2

I have an associative array of dotfile names to ids that looks exactly like this:

declare -A ids=(
  [".steve"]="1 4 5 6 10"
  [".john"]="3 4 5 1 11"
  ...
)

When I run this code I get:

./declare_ids.sh: line 23: .steve: operand expected (error token is ".steve")

This error seems really, really vague. I don't understand what is going on. I'm pretty new to bash and have just been learning about associative arrays in bash v4. Could anyone help?

EDIT:

The shebang line in this script is #!/bin/bash. I am running this inside of a zsh terminal on OS X, and I installed bash via brew install bash.

bash --version says:

GNU bash, version 4.4.12(1)-release (x86_64-apple-darwin15.6.0)                                                                                                │
Copyright (C) 2016 Free Software Foundation, Inc.                                                                                                              │
License GPLv3+: GNU GPL version 3 or later <http://gnu.org/licenses/gpl.html>                                                                                  │
                                                                                                                                                               │
This is free software; you are free to change and redistribute it.                                                                                             │
There is NO WARRANTY, to the extent permitted by law.

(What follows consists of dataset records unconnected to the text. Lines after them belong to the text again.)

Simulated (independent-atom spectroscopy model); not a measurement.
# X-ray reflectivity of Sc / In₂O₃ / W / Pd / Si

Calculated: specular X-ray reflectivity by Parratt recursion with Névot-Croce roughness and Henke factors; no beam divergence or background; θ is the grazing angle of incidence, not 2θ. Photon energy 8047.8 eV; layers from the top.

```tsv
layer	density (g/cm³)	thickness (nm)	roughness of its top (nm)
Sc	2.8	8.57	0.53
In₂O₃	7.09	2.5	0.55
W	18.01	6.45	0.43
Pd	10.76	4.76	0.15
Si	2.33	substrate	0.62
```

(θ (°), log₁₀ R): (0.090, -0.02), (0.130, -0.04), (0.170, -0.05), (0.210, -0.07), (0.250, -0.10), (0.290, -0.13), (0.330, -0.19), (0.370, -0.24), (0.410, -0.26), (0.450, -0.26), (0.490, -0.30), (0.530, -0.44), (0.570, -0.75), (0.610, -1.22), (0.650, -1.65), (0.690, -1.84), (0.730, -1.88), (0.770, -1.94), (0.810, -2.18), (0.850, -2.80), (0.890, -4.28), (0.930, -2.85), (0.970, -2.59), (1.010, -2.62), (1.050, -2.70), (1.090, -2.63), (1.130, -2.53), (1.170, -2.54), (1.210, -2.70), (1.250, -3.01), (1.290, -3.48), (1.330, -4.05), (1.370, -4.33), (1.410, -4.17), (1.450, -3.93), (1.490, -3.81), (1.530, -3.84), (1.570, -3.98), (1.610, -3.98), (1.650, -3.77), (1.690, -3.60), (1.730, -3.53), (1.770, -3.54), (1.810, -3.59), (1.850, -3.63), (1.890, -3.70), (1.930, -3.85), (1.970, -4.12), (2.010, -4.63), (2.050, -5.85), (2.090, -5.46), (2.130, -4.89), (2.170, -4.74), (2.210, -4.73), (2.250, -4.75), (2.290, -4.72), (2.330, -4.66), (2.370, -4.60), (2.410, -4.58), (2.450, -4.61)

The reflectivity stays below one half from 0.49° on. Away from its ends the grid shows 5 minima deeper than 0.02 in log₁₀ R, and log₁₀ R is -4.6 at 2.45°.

This is also the case when I put bash --version immediately before the declare -A line.

and which bash returns /usr/local/bin/bash. The script is invoked inside the terminal simply by typing ./declare_ids.sh.

EDIT AGAIN:

As it has already been said echoing $BASH_VERSION is different than bash --version. $BASH_VERSION is 3.2.57(1)-release.

Is there a way to make /bin/bash upgraded? I use this script on a ubuntu circleCI box as well, so anything hardcoded to what brew does would be bad.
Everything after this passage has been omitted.